The Playgoer: Pulitzer buzz

Custom Search

Wednesday, April 05, 2006

Pulitzer buzz

Would you call any of these three the most "distinguished play by an American author, preferably original in its source and dealing with American life" to premiere between March 2, 2005 and March 1, 2006*?

"Red Light Winter" by Adam Rapp
"Miss Witherspoon" by Christopher Durang
"The Intelligent Design of Jenny Chow,"by Rolin Jones

Well according to Michael Riedel they are now the finalists for the next Pulitzer Prize in Drama, to be awarded on April 17. Of the three I only saw "Witherspoon" and you can guess my reaction this honor by reading my review. I've heard good things about the other two--but was hardly under the impression that either has been received as a "major play."

Of course, the extent to which such a prize matters at all is dependent on what else came out in the given year. Alas, no other new American plays spring to mind at the moment. But what would you nominate?

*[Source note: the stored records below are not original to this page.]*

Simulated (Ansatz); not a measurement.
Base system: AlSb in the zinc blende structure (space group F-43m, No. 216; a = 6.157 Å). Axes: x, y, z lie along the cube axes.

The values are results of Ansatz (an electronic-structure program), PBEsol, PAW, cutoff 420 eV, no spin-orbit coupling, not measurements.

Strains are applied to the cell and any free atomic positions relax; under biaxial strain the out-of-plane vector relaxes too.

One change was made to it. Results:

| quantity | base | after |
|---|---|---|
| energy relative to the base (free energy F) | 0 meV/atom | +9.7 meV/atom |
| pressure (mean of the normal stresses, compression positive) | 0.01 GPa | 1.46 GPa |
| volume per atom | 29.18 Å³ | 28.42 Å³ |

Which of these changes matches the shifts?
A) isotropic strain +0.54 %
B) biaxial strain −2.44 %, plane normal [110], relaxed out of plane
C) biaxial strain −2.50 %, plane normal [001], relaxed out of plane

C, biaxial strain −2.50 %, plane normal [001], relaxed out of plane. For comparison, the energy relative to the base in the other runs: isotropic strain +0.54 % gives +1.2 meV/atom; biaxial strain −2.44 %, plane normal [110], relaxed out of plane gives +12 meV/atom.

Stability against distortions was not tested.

Riedel has some very interesting dirt, by the way, on the exclusion of the much-praised In the Continuum, possibly due to the objections of one Anna Deavere Smith!

Smith is one of the "jurors," along with critics Linda Winer and Chicago's Chris Jones.

* Guidelines as spelled out on the Pulitzer website.

13 comments:

Anonymous said...

People can say these awards don't matter, Rent got one, Neil Simon blah blah blah. But they do. And this list is pathetic.

Anonymous said...

wow, do they have to pick one of these? aren't they allowed to award "no prize"? if they do pick one of these, they're just further undermining what little credibility they have... reminds me of the grammys years ago when Toto swept (my first realization that perhaps, just perhaps, awards were full of crap).

parabasis said...

What are the dates that function as the deadlines for eligibility? Also, how do they decide when a play is "done"? WHen it's published? WHen it is first reviewed? What do you do, for example, with WELL?

I think if you read my website, you'd know that I'd put Itemar Moses' "Bach at Leipzig" up there. And there are a host of very interesting and talented writers who had regional premiers this year-- PASSION PLAY: A CYCLE at Arena comes to mind. I dunno. Just feels like they didn't do their homework.

Keerist.

Anonymous said...

I saw both "Red Light Winter" and "Jenny Chow." Both were promising pieces with flashes of fine, funny writing. But in the end neither felt like an entirely successful play.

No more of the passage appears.